The two helicopters used for sling operations were fitted with dual external cargo hooks, which attached to rings on a 100 ft long line. This enabled the egg collector (‘sling person’) to be slung 100 ft below the helicopter to access the nests. The line could be released by the pilot via a quick release system for the cargo hooks. The cargo hooks were fitted with primary and back-up dual quick release systems, to reduce the likelihood of inadvertent pilot activation and provide redundancy in case of failure. One of those two helicopters was an R44 Raven II, registered VH-IDW, operated by Helibrook Pty Ltd. The third helicopter was primarily to be used for transporting eggs, although both its pilot and collector also collected eggs on foot and wore a harness so they could be slung under either of the other two helicopters as needed.
At about 07:03 Central Standard Time, the three helicopters departed from Noonamah, for a 90-minute flight to a site where fuel drums had been pre-positioned en route to the collect sites. Fuel was available at Noonamah and the drum site, however, there were no accurate records of fuel uplift for VH-IDW.

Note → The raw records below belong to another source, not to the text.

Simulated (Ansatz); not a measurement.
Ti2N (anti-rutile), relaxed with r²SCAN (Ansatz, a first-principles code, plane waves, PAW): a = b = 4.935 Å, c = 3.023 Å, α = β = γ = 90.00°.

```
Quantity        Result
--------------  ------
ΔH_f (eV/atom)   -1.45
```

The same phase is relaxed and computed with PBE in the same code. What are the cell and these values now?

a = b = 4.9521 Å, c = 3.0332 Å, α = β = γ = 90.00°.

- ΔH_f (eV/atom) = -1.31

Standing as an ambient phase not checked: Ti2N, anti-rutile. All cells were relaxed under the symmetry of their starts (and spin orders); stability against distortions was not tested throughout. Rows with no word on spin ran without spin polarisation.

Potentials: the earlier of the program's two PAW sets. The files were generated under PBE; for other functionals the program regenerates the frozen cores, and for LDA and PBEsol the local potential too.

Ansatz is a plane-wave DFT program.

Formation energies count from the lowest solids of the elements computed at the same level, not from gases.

The helicopters departed from the drum site at about 08:30 and tracked to the King River staging area, where the crews prepared to commence egg collection operations. Recorded OzRunways data for two of the helicopters recorded their arrival at the staging area at 08:50. The pilot and sling person of VH‑IDW planned to start the egg collection from a nest located close to the staging area. At about 09:00, the other two helicopters departed the staging area for their crew to commence collecting eggs about 12 km to the north-east. Data recorded for the egg collection showed that the crew of those two helicopters collected eggs from nine nests between 09:11 and 10:14.
By 10:14, the four crewmembers operating to the north-east became concerned that they had not heard any radio communications from the crew of VH-IDW since departing the staging area. As a result, one of the pilots elected to return to the area they expected VH-IDW to be operating in. At 10:36, the pilot located the wreckage of VH-IDW and landed near the accident site. They found the helicopter substantially damaged having collided with trees and terrain. The sling person was deceased, and the pilot had sustained serious injuries. After providing reassurance to the pilot of VH-IDW, the other pilot returned to their helicopter and took off briefly to get mobile reception and call for assistance. A Careflight helicopter arrived on site at about 12:30 and airlifted the pilot to Maningrida, where they were transferred to an aeroplane and flown to Darwin.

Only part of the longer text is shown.